America's newest champion is being honored by Wheaties. At a news conference Monday in Salt Lake City, Wheaties announced that women's figure skating gold medallist Sarah Hughes would be pictured on the 18-ounce package of the cereal beginning next month.
"Winning a gold medal is something that I've dreamed about for most of my life," said Hughes, who began figure skating at age three. "To top it off, now I have my own Wheaties box. This is really a dream come true."
Hughes, 16, entered last Thursday's long program in fourth place. She skated flawlessly and won the gold medal.
The box featuring Hughes continues Wheaties' tradition of honoring great athletic champions dating back to Johnny Weismuller and Babe Didrickson in the 1930s. Other notable winter sports honorees include Kristi Yamaguchi, Eric Heiden, the 1980 U.S. men's hockey team and the 1998 U.S. women's hockey team.
THINGS WE DON'T UNDERSTAND
Officials in the Kazakhstan city of Aktobe said they'll continue to encourage people to become janitors by offering the best custodians luxury vacations on the beaches of the United Arab Emirates.
The Kazakh Khabar news agency reports that low monthly salaries -- about $30 -- were the reason officials began offering vacations as an incentive for Kazakhs to pursue the custodial arts. Previously, janitors were promised government housing.
This year, 22 janitors received top honors. Two of them will vacation in the U.A.E., while the rest were awarded free passes to health spas.
(Thanks to UPI's Marina Kozlova)
NEWS OF OTHER LIFE FORMS
Long Island, N.Y., native and retired science teacher Irv Gordon will reach a milestone next month that no other individual has accomplished in the more than 100 years of the automobile: driving two million miles in the same vehicle.
To mark the occasion, Gordon on March 27 will his red 1966 Volvo P1800 through the heart of New York City to Times Square, where he'll be the honored guest at Volvo Cars of North America's 75th anniversary party. The bash will be held at the Times Square Studios of ABC-TV's "Good Morning America."
Gordon bought his P1800 on June 30, 1966, for $4,150. His long commute to work (a 125-mile daily round trip) and his passion for driving enabled him to log his first 250,000 miles in five years. "The car never gave me any problems -- didn't overheat, never failed to start. At about half a million miles, the car was driving better than ever, and that's when I was sure this is an extraordinary car," Gordon said.
In October 1987, Gordon celebrated his one-millionth mile by driving a loop around the Tavern on the Green in New York's Central Park. Following his retirement a few years later, he made driving his pastime -- going to Cincinnati for coffee or to Denver for lunch.

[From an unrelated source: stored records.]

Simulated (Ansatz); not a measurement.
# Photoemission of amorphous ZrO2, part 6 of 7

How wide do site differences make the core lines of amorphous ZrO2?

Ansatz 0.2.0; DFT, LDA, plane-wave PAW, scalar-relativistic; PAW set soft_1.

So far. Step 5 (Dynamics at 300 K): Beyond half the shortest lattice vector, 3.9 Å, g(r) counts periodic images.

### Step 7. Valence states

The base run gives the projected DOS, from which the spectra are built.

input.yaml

In 1998, the Guinness Book of World Records honored Gordon's Volvo P1800 as the vehicle with the "the highest certified mileage driven by the original owner in non-commercial service."
TODAY'S SIGN THE WORLD IS ENDING
Police in Detroit said an apparent dispute over a $40 radio led to a shooting that killed a 6-year-old girl and left three other children and a woman wounded.
Police Cmdr. Bryan Turnbull said investigators are looking for as many as two suspects who fired into a car containing the woman and four children. He said one of the suspects allegedly believed he had been given a counterfeit $20 bill when he sold a radio to someone in the victims' house.
AND FINALLY, TODAY'S UPLIFTING STORY
It was quite a sight last weekend in Chicago -- more than 350 firefighters, men and women in full, heavy regalia, climbing the steps of the city's John Hancock Center, running to the 100th floor.
The event was more than just a tribute to their fallen comrades of the Sept. 11 attacks; they did so as part of the American Lung Association's annual fun run in the tower. One of the firemen told a reporter that many people burst into tears at the sight of the show of solidarity. Firefighters from nearby Indiana and Wisconsin and other parts of Illinois also took part.